On 20/10/2011, at 10:32 PM, Jan Hubicka wrote:
> Hi,
>> Jan,
>>
>> The following patch started as a one-liner for ipa-inline-analysis.c:
>> account_size_time() to merge predicates when we are adding data to entry[0]
>> (i.e., when space for 32 size_time entries is exhausted):
>>
>> @@ -537,6 +592,9 @@ account_size_time (struct inline_summary
>> }
>> else
>> {
>> + e->predicate = or_predicates (summary->conds, &e->predicate, pred);
>> e->size += size;
>> e->time += time;
>> if (e->time > MAX_TIME * INLINE_TIME_SCALE)
>
> As we discussed, this is not needed in current form because we arrange first
> predicate to be always
> true and thus we could always place there all the costs that did not fit
> elwhere.
>
> The patch has a problem with fact that the predicates must be always
> conservative i.e. when
> they are proved to be false the code must be unreachable after inlining.
I don't understand your point. The OR-ing of the predicates allows us to merge
size_time_entries and keep the total number of them under a desired limit.
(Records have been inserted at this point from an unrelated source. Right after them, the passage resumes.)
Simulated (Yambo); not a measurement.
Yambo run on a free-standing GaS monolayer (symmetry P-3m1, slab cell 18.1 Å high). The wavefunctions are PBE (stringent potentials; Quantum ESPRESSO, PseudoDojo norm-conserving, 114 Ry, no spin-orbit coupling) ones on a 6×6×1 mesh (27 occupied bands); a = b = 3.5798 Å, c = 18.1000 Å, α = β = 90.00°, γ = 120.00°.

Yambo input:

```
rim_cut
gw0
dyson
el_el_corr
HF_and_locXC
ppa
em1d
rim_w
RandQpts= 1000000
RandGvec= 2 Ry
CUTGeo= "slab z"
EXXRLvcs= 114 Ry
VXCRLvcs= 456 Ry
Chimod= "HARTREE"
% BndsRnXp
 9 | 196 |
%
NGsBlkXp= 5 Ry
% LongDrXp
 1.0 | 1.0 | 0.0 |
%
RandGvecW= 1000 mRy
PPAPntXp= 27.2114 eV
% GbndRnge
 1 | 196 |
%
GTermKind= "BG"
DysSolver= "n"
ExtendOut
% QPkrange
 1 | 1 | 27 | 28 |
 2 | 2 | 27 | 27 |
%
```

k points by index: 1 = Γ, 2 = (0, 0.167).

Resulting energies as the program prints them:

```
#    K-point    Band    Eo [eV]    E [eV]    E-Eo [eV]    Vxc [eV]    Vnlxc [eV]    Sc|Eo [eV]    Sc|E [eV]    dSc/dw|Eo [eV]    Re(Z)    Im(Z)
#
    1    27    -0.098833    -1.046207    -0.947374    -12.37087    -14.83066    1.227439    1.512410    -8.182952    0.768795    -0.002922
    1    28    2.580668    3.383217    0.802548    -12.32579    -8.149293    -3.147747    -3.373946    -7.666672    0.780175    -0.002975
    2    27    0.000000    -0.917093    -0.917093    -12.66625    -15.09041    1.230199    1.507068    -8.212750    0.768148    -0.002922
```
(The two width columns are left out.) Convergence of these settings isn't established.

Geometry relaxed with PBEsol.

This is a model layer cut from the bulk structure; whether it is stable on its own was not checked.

Currently all merging goes into entry[0], and the patch makes the extra
information to get distributed across more entries. Because we OR the
predicates, we keep the information conservative; now in order to say that
certain code will be unreachable the inliner has to prove to be false the OR-ed
predicate.
Now, one can argue whether it is actually a benefit to distribute the
information more evenly and, consequently, making more predicates harder to
disprove. In current scheme we have the surplus of size_time information under
one impossible-to-disprove predicate and many entries with
easier-to-disprove-predicates. My patch changes the situation to having most
of the size_time information in entries with harder-but-possible-to-disprove
predicates.
Am I missing something?
>
> We could either go with your patch with the distance fuction modified to
> accept
> only predicates such that the new predicate is implied by them. If you are
> willing to play with this, I have no problem with going for this.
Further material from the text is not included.